The Government’s Committee on Climate Change warned yesterday that low American shale gas costs as a result of fracking “could present a direct competitiveness risk to UK gas-intensive firms trading with the US”. The committee said that “in the longer term there is a risk that investment and jobs could relocate to the US”.
Viewed globally, this relocation is already under way. Taiwanese and Saudi chemicals firms are among those planning investments worth more than $90 billion in new US plants to take advantage of low energy costs. From being a net importer two years ago, America expects to be exporting chemicals worth $30 billion a year by 2018. At the same time it is preparing to boost its gas liquefaction capacity by a third in order to sell its shale gas surpluses abroad.
The impact on British industry will be profound, and the policy imperatives are clear. The Government should, first, avoid the trap of committing itself to high prices for future energy supplies when there is a clear possibility that wholesale prices will fall rather than rise in the medium to long term. That it has already guaranteed extravagant prices for power from new nuclear plants to woo foreign investors only makes it more important not to follow the same path for renewables. The result would be higher domestic energy bills and the risk of steep job losses for the sake of self-imposed carbon targets not observed even elsewhere in Europe.
Wake up politicians, and smell the coffee. You are weakening your economies and increasing unemployment by driving away energy dependent industries.
This is not America’s fault. In fact, the USA’s private sector has shown the way, by using technology, commonsense and commercial initiative to lower its dependency on often hostile energy cartels. Thanks to fracking technology, which the USA’s private sector invented, it has lowered its energy costs and increased the efficiency of its economy. In the ultimate riposte to militant green lobbyists, who would weaken our economies while darkening our homes and streets, the USA has also lowered its CO2 emissions by using fracking to produce much more natural gas.

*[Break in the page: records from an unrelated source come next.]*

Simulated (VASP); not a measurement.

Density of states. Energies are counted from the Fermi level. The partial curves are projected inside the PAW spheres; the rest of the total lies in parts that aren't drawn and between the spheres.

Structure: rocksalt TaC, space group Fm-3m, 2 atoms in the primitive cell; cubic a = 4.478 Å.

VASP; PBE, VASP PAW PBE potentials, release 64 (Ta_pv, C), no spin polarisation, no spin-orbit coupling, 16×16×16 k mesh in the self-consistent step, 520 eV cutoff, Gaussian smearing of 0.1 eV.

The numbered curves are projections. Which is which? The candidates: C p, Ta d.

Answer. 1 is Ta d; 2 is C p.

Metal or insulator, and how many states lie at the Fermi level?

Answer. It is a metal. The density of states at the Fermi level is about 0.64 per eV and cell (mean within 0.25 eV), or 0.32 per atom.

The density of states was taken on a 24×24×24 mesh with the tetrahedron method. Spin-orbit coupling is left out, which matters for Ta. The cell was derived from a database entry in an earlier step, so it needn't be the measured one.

Over the last several years FT Money has repeatedly forecast that thanks to technological innovation, energy prices would be lower in real (inflation adjusted) terms over the long term. We were not thinking of expensive, obtrusive and inefficient wind farms, although they have a small role to play. Instead, we were thinking of more efficient renewable technologies, led by solar, plus safer new nuclear power, and especially the cleaner and also cleanable fossil fuels on which we will be very dependent for many more decades.
Fortunately, there are vast quantities of fossil fuels available, thanks to our improving technologies, including commercial deposits of shale gas and oil which are increasingly known to be in most countries. The cost of not developing these resources is a decline in economic competitiveness and all the other problems that would involve.